Part three of the bill

15. NUS believes the proposals to require landlords to check the immigration status of tenants in private rented accommodation will place undue burden and cost on all students who already struggle to find and afford quality accommodation while they study. It will also subject their personal information to unnecessary and unmanageable risks.

16. The bill proposes private landlords, largely unregulated and unenforced, collect and hold personal information they would normally never collect from students. Normal documentation for student renting does not require immigration information, or information relating to citizenship as for many students, the credit checking process is not suitable. These proposals risk providing very personal information to a landlord who currently has no requirement to protect that data or keep it securely. NUS finds this proposal deeply disturbing in an era where data protection is of the upmost importance.

17. The British Property Federation, The Chartered Institute of Housing, UNIPOL and the National Landlords Association have all expressed concerns that the uncertainty of how to comply with the regulations, and how to check the significantly varied types of immigration and citizenship documents, would result in "landlords favouring applications for accommodation from households which are easier to verify" and would be "unhealthy for the diversity of communities." This will have a higher impact on houses with multiple occupancy as each tenant will need to be checked separately, and already diverse communities which often occur in close proximity to education institutions. It is also important to note that younger students are less likely to have the documentation they require to show UK citizenship such as a drivers licence or passport and as such will not be able to provide this in the short time that many tenancies are agreed.

18. NUS are particular concerned about the difficulties these provisions will place on international students who are required or seek to secure their accommodation prior to arrival. For some students, not having an address where they will be staying when they arrive at the boarder causes delays and has caused refusal. Many towns and cities with multiple education institutions often face a severe shortage of housing at the beginning of the academic year, and the inability of students to secure housing prior to arrival as proposed by this clause, would place them at a higher risk of homelessness. In Glasgow there are only 9,395 purpose built beds for more than 52,255 full time students. In Brighton and Hove there are five full-time undergraduate students for every bed-space. The 2013 European Student Spotlight report by Savills proposes UK cities as their feature low-supply cities for student housing.

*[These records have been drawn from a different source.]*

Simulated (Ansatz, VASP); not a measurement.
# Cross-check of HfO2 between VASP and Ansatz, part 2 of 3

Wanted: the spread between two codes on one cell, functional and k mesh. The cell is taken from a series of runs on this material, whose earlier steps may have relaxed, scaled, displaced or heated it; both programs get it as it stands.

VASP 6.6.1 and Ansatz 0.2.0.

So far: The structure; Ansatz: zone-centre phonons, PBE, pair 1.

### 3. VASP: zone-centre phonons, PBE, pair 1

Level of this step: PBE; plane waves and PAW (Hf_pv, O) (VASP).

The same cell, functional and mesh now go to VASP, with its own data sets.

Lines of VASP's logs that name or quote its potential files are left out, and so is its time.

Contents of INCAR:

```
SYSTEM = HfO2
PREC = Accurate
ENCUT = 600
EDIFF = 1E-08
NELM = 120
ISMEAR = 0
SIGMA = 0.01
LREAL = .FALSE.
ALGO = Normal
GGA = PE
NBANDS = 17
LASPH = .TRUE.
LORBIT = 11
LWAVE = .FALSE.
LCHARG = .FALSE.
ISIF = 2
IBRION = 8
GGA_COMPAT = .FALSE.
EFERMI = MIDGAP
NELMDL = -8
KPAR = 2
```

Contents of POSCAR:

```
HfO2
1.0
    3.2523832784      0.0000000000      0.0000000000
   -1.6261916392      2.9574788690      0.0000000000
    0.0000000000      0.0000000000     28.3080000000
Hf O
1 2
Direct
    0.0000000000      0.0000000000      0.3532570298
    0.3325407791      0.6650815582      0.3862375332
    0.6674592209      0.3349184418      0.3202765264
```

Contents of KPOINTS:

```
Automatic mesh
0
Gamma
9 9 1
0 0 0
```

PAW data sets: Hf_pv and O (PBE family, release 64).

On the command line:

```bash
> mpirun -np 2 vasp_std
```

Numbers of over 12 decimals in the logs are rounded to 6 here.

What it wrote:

19. NUS is also deeply concerned by the bill’s impact statement suggestions that estate agents will stand to gain £36 million by charging landlords and tenants to carry out these checks. This additional cost is unnecessary given the rigorous checks that students are subjected to upon application, arrival and throughout their courses.

20. NUS is deeply concerned with the premise that Part 3, Chapter 2 National Health Service is based upon, namely that international students do not currently contribute to the National Health Service. The average tuition fee for international students is approximately £12,000 per year. Each student must prove a maintenance provision of at least £800 per month (up to nine months) before gaining a visa. Many will work part-time and pay National Insurance (NI) contributions. BIS suggests that international students contribute £7.9 billion to the UK economy each year. To suggest that they make no contribution to the National Health Service shows a flawed understanding of both the concept of contribution and the understanding of the way the National Health Service is funded.  

21. NUS highly values the contribution international students make to campuses across the UK and is deeply concerned the impact these proposals would have on the ability of international students to choose the UK to study. In particular, these proposals could have a significantly detrimental impact on the ability of PhD students, who are the most likely to bring families with them while they complete their research degree. An international PhD student with a spouse and two children would be required to pay £3000 at the point of visa application in addition to their visa costs which can be up to £781 per applicant and per family member. This would make the UK the most expensive option for PhD students at the point of application. It would effectively price many international students out of attending a UK intuition.